Posted by EconomyLand | Posted in Baths and Babes , Byzantine , Holy Land , Roman domestic | Posted on 04:24:00
Introduction: Graeco-Roman domestic sexuality rested on a triad: the wife, the concubine and the courtesan. The fourth century BC Athenian orator Apollodoros made it very clear in his speech Against Neaira quoted by Demosthenes that ‘we have courtesans for pleasure, and concubines for the daily service of our bodies, but wives for the production of legitimate offspring and to have reliable guardians of our household property’. Whatever the reality of this domestic set-up in daily life in ancient Greece, this peculiar type of ‘ménage à trois’ pursued its course unhindered into the Roman period: monogamy de jure appears to have been very much a façade for polygamy de facto. The advent of Christianity upset this delicate equilibrium. By forbidding married men to have concubines on pain of corporal punishment, canon law elaborated at Church councils took away from this triangular system one of its three components. Henceforth, there remained only the wife and the courtesan.

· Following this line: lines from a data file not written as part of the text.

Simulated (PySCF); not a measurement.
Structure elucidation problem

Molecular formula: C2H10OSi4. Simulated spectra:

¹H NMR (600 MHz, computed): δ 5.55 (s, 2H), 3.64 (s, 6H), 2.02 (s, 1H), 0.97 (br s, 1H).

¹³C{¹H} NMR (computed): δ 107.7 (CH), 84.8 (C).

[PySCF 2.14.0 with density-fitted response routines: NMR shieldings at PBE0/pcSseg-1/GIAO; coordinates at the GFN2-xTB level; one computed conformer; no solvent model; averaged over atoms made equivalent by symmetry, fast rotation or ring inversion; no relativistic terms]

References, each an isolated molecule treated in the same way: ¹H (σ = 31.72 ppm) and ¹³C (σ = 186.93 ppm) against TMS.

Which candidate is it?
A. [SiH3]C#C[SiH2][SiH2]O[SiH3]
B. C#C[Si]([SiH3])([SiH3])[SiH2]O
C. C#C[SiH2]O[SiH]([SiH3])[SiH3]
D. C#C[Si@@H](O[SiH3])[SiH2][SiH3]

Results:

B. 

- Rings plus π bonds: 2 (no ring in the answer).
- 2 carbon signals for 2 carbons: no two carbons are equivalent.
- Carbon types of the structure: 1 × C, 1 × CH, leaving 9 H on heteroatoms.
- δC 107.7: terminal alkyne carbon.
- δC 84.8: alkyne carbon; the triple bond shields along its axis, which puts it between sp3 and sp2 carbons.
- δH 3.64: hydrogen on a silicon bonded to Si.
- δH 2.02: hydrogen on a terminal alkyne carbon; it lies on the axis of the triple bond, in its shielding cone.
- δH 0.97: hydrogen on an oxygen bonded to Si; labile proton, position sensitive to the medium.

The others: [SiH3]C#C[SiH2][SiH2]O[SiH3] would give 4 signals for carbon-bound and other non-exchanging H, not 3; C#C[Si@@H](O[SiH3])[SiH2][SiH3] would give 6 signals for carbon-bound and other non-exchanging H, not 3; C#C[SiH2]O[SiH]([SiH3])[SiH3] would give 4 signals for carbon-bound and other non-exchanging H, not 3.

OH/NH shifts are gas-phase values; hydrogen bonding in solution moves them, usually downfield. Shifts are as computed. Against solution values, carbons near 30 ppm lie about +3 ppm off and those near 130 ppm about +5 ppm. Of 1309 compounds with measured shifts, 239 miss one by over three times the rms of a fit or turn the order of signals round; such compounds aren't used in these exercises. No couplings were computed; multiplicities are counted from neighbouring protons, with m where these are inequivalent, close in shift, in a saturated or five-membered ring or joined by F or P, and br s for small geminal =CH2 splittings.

If we are to believe the Lives of the holy monks of Byzantine Palestine, the Holy Land (in particular the Holy City of Jerusalem, the aim of pilgrimages at the very heart of Christianity) was replete with ‘abodes of lust’ and prostitutes tracked down the monks in their secluded caves near the River Jordan. Thus, we are faced with a paradox: the coexistence of holiness and debauchery, of Christian asceticism and lust. Lest we forget that virtue is meaningless without vice, that holiness cannot exist without lewdness, a fifth century AD Gnostic hymn from Nag-Hammadi in Middle Egypt proclaimed: ‘I am She whom one honours and disdains. / I am the Saint and the prostitute. / I am the virgin and the wife. / I am knowledge and I am ignorance. / I am strength and I am fear. / I am Godless and I am the Greatness of God’.